Introduction plus a question about Fetch Dickson and Queer Guy
Hello! I am very new to the QAF fandom. I only saw the series for the first time in October. There was a brief period of time when I could watch the full episodes on a website in China. Sadly, they are no longer accessible.
Anyway, I have been searching for some time for a community that is still having in-depth discussions about the show, for many have been closed or inactive for a while. I am glad that I found you!
I really enjoy reading post-513 fic, and I have been kind of working on my own. As I develop my storylines, I sometimes wrestle with how to resolve problems that I have with canon, such as the crazy timeline.
One problem I have is that I find it very unrealistic that a t.v. station would hire a recent gay porn star to be their "Queer Guy." Based on what I have read on various websites, I am far from alone in feeling this way.

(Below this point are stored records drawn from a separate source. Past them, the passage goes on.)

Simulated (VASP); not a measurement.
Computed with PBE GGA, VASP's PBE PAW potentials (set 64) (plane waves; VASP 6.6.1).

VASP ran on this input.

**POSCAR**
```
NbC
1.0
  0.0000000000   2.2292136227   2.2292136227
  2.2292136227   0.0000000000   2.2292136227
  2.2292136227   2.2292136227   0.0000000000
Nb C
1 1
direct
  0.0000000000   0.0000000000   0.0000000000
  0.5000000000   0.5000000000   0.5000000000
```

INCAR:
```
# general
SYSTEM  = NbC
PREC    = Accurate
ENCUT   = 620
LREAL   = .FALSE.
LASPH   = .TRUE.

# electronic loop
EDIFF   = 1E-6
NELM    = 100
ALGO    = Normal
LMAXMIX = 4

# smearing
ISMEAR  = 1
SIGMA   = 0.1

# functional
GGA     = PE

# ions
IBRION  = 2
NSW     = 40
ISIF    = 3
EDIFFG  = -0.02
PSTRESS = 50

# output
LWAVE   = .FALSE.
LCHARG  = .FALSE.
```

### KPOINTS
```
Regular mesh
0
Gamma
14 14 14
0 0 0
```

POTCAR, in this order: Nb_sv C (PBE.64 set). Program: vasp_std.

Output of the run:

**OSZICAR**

How, then, do you deal with this when writing about Emmett? Do you pretend that Fetch Dickson never existed? Do you pretend that QAF takes place in a universe where t.v. stations have no problem hiring former porn stars?
Has anyone written a story where this did become an issue for Emmett... like someone sent videos of Fetch Dickson to channel five news? Or maybe a new boyfriend didn't realize at first that Emmett was once a porn star?
Would strangers recognize Emmett as Fetch, or Queer Guy, or both?
ETA: I started thinking about this after I came across a story on Queerty.com about an employee at Subway who was fired after it was discovered that he has done gay porn. Click Here for the article
In the comments section, poster #26 wrote:
This is why I was jumping-up-and-down mad in the fifth season of Queer As Folk when they depicted Emmett getting a high-profile job on a major Pittsburgh TV station as a Queer Eye-style commentator. This came just three years after he made himself famous in the same town as an award-winning web-porn star named Fetch Dixon. We were asked to believe the TV station just threw him on the air with no background check, and that no mischievous fan, not only didn't recognize him, but hadn't saved any downloads of him jerking off for a web camera, ready to send to the tabloids or competing stations in town. (Bad timing too; the Jeff Gannon White House scandal had just broke a few months before that dreadful last season of the show began.)